Columbia College is offering a new entrepreneurship course, “Venturing to Change the World,” taught by Damon Phillips, the Lambert Family Professor of Social Enterprise at the Business School, and Amol Sarva CC’98, a technology entrepreneur who co-founded Virgin Mobile USA and Peek.
The weekly, three-hour seminar, a collaboration with Columbia Entrepreneurship, comes in response to student interest. Sixty students are enrolled in the course.
The course seeks to “expose students to the intellectual foundations and practical aspects of entrepreneurship.” The syllabus is divided into three modules: thinking (Who is an entrepreneur?), creating (What are the elements of a successful startup?) and doing (How to pick a cofounder.).
“Students have expressed interest in a course like this for several years, particularly students in CORE,” said James J. Valentini, dean of Columbia College and vice president of Undergraduate Education. “This is a course that is very important for us to offer."
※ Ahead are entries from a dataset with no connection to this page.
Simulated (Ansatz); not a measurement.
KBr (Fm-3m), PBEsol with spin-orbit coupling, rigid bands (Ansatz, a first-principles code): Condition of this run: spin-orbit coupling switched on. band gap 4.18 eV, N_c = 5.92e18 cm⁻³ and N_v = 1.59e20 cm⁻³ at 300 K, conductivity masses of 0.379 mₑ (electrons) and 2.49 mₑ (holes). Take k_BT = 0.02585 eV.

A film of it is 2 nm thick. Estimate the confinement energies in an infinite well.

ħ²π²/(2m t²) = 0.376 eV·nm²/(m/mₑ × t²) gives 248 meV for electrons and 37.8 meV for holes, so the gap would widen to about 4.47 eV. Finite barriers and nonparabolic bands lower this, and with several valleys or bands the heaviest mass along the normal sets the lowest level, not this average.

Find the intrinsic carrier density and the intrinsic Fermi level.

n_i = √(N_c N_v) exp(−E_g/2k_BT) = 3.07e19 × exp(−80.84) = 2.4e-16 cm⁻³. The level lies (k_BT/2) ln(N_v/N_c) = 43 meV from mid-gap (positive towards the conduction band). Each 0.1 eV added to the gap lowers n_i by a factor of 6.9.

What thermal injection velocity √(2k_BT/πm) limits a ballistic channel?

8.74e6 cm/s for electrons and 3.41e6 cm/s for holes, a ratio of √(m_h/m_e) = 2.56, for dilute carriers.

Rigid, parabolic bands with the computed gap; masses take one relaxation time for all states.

Sarva, who calls entrepreneurship “a powerful force driving progress in our civilization,” believes that the course, a first at the College, was designed in the spirit of the Core Curriculum insofar as it equips students with fundamental knowledge. “Understanding [the] dynamics [of entrepreneurship] and how to harness them and put them to work for the right purposes is really important for young people,” he says.
The College is also developing a second course to extend the entrepreneurship curriculum.
These courses build upon several other efforts that the College has undertaken in recent years, including launching the Startup Internship Program through the Center for Career Education (CCE), in collaboration with CORE, and establishing a Startup Internship Fund, also through CCE.
Last year, the College began sponsoring and funding the Undergraduate Challenge as part of Columbia Entrepreneurship’s Columbia Venture Competition (CVC). Three undergraduate student teams won a total of $50,000 to propel innovative and promising business proposals. Shriya Samavai CC’15, an art history major with a concentration in business management, and Lauren Field BC’16, an English major and art history minor, won the overall competition with their endeavor Academy Of (now Studio Lucien), a company that makes apparel inspired by works of art.
"Enthusiasm for entrepreneurship is very high right now — CORE has more than 4,000 people on its email list, including many College students," Valentini said. "I would like Columbia College students to recognize that entrepreneurship is something that any of them can do. Entrepreneurship is just an idea meeting an opportunity and turning into a successful enterprise. Columbia College students have no shortage of ideas, and the world offers no shortage of opportunities for those ideas to develop.”